In consumerism today, we’re dealing with generations built on distraction. When everyone turned from printed media to online, everything became noisier. Whereas before you had one newspaper with multiple pages, now you have 10 apps, five social media channels, three email accounts, two Slack conversations… and a thousand notifications you couldn’t possibly read.
Or so it seems.
With so much information available, how can anyone show brand loyalty? You can’t be loyal to anything when you have multiple ads, notifications and messages constantly pulling on your attention.
Disruption has become the name of the game, if only to garner attention for a second or two.
Of course, brands have tried to combat this by hunkering down on brand loyalty programmes to keep people’s attention. These are based on rationality: buy five coffees, get one free; or build up X amount of points and get a money-off voucher.
Which are all nice to have, but are they truly building brand loyalty? Our mantra is that we exist to make shoppers’ lives easier, and this is what makes our clients successful.
Yet most brand loyalty programmes are increasingly complex.
As a result, loyalty has dropped.
Recent findings by the Bond Brand Loyalty report suggest that the average person is engaged in just over 14 loyalty programmes. Perhaps “engaged” is the wrong word, however, as fewer than half are redeeming points, and another study by Mintel shows that a third of customers use multiple loyalty schemes simultaneously to get the best deal whenever it suits.

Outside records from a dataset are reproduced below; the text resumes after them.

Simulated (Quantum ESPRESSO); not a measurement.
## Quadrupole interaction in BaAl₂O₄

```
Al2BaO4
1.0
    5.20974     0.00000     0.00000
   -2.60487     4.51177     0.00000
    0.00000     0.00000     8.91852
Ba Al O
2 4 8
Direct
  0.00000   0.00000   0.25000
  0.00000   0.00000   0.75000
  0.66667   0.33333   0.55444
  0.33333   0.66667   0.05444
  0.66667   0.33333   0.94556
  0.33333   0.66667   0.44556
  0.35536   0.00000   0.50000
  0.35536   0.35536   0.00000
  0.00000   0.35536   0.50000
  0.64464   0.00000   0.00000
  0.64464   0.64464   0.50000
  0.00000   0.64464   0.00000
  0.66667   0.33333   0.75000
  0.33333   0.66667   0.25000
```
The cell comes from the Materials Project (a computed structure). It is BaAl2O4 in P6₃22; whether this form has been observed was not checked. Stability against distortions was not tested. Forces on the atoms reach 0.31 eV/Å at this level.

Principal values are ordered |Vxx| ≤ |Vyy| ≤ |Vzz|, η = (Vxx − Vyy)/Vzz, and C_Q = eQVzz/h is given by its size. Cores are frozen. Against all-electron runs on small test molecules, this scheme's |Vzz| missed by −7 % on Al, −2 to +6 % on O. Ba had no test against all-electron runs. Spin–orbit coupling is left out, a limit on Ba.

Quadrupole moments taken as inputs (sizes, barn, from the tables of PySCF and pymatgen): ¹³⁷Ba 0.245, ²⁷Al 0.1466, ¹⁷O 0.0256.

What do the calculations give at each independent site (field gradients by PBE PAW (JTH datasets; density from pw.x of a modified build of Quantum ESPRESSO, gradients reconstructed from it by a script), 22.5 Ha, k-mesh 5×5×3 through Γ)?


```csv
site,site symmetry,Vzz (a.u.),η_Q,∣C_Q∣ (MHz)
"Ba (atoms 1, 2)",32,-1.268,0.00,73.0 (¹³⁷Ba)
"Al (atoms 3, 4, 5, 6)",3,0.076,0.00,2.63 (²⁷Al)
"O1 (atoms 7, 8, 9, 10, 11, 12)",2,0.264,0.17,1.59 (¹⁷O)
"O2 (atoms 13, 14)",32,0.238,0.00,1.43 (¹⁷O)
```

At the same time, acquiring new customers is anywhere from five to 25 times more expensive than retaining new ones.
So what to do?
Randomness vs regularity
Perhaps the key lies in the type of loyalty programme rather than whether or not to have one.
I used to go into my local coffee shop each morning and 99% of the time I’d pay for my coffee like everyone else. But occasionally I’d get a “this one’s on me” or “don’t worry about it today”.
The randomness of this occurrence was what led to a feeling of surprise and delight.
If you’re waiting for loyalty vouchers to come through, when they arrive, you’re nonplussed. But when it comes to a random free coffee, that you don’t expect in the first place, there’s a certain joy in that. The time between each occurrence and the situation was random, so there was no expectation.
The idea was simple, yet effective.
It saved me less than £2.50 and probably cost the coffee shop in question even less but the simpleness and randomness combined was what kept me coming back.
Now, how many retailers can say they’re building loyalty based on that margin?
So perhaps the future of the brand loyalty programme is not so much building regularity, but in building simple, random acts of kindness.
In a world where everything is increasingly automated, complex and where bad news is almost more predictable than good, a simple surprise could go a long way.
By Ray Kieser, Managing Director.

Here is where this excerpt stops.